Tuesday, November 6, 2007

Snow Falling on Cedars by David Guterson

Books like Snow Falling on Cedars are so hard to review. For one, I loved it, and any book I absolutely loved is hard to review because I can't possibly hope to say, nor should I say, everything that made me love it. For another, there was so much going on in it that it's hard to bring it down to something nice, neat, and concise to stick on ye olde blog. That and I promised myself I would retire the phrase "brings to life" for a while, and it's going to be hard to avoid with this book. This all being said, my best advice to you would be to scrap this feeble attempt at a review and just go grab a copy of this book and read it. If I haven't deterred you, here's the review all sad and short and revealing very little of the awesomeness.

Snow Falling on Cedars, set on a scenic island off Washington state known for its fishing and its strawberries, begins and ends with the trial of Kabuo Miyamoto who is charged with the murder of fellow islander and fisherman Carl Heine. As the testimony in the trial proceeds, we meet and become intimately acquainted with many members of the community of islanders which is divided between its white citizens and its significant population of Japanese-Americans. Taking place just after World War II, the novel deals with lingering prejudices from wartime when the island's Japanese Americans were "resettled" in California for the duration of the fighting and when even those white islanders who might have once been favorably disposed to their Japanese counterparts struggle to reconcile their post-war relationships with their Japanese neighbors after fighting the Japanese during the war.

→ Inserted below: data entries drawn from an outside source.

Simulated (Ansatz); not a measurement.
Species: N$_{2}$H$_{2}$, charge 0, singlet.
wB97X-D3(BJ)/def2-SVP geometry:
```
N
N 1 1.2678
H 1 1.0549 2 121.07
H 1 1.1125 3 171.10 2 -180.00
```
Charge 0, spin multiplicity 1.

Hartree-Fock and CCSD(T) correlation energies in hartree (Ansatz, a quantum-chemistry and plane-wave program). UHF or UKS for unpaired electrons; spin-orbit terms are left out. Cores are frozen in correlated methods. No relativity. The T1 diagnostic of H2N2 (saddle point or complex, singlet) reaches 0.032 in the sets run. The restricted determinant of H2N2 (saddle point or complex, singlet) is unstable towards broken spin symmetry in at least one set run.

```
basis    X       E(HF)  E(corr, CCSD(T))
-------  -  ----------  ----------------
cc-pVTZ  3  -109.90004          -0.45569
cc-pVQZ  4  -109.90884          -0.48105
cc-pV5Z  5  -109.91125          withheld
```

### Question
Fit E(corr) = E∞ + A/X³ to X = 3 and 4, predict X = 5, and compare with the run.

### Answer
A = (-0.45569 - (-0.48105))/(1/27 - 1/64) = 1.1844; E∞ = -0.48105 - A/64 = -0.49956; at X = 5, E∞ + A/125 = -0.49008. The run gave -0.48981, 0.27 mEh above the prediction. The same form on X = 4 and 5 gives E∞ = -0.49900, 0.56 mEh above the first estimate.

Guterson takes on so much with this novel and does it beautifully. Starting at the center with the trial, Guterson works out throught the entire community exploring a forbidden affair, intense prejudice, war wounds of both the physical and emotional sort, hopes, dreams, struggles, and finally healing for a community that is coming to terms with itself. Guterson's narrative flows seamlessly between past and present between trial testimony and deeply personal memories. His prose is vivid and makes it totally possible to see, smell, and even taste the unique surroundings of San Piedro Island. The greatness of this book lies in the community that Guterson creates and his immense talent for perfectly capturing moments we might have some sense of but could never describe so deliciously.

He captures the feel of a thunderstorm...

Late in the afternoon, at about four-thirty, heavy clouds shadowed the strawberry fields. The clean June light went softly gray and a breeze came up in the southwest. It was possible, then, to feel the cool pause before the first drops fell. The air turned thick; sudden gusts caught the cedars at the edge of the fields and flailed their tops and branches... The pickers craned their necks to watch the clouds and held their palms out to check for rain. At first just a few drops raised tiny wisps of dust around them and then, as if a hole had been punched in the sky, and island summer rain poured hard against their faces...

...Kabuo's memory of the sea from his prison cell...

From his bunk in the Island County Jail he felt the sea again and the swells under his boat as it rode over the foam; with his eyes shut he smelled cold salt and the odor of salmon in the hold, heard the net winch working and the deep note of the engine. Rafts of seabirds rose off the water, making way in the first misty light with the Islander bound for home on a cool morning, half a dozen kings in her hold, and the whine of the wind in her rigging.

and the essence of a snow day:

Yet on the other hand the snowstorm might mean a respite, a happy wintertime vacation. Schools would shut down, roads would close, no one would go off to their jobs. Families would eat large breakfasts late, then dress for snow and go out in the knowledge that they'd return to warm, snug houses. Smoke would curl from chimneys; at dusk lights would come on. Lopsided snowmen would stand sentinel in yards. There would be enough to eat, no reason for worry.

1 comment:

  1. I read this long ago, when it first came out, but I do remember really enjoying it.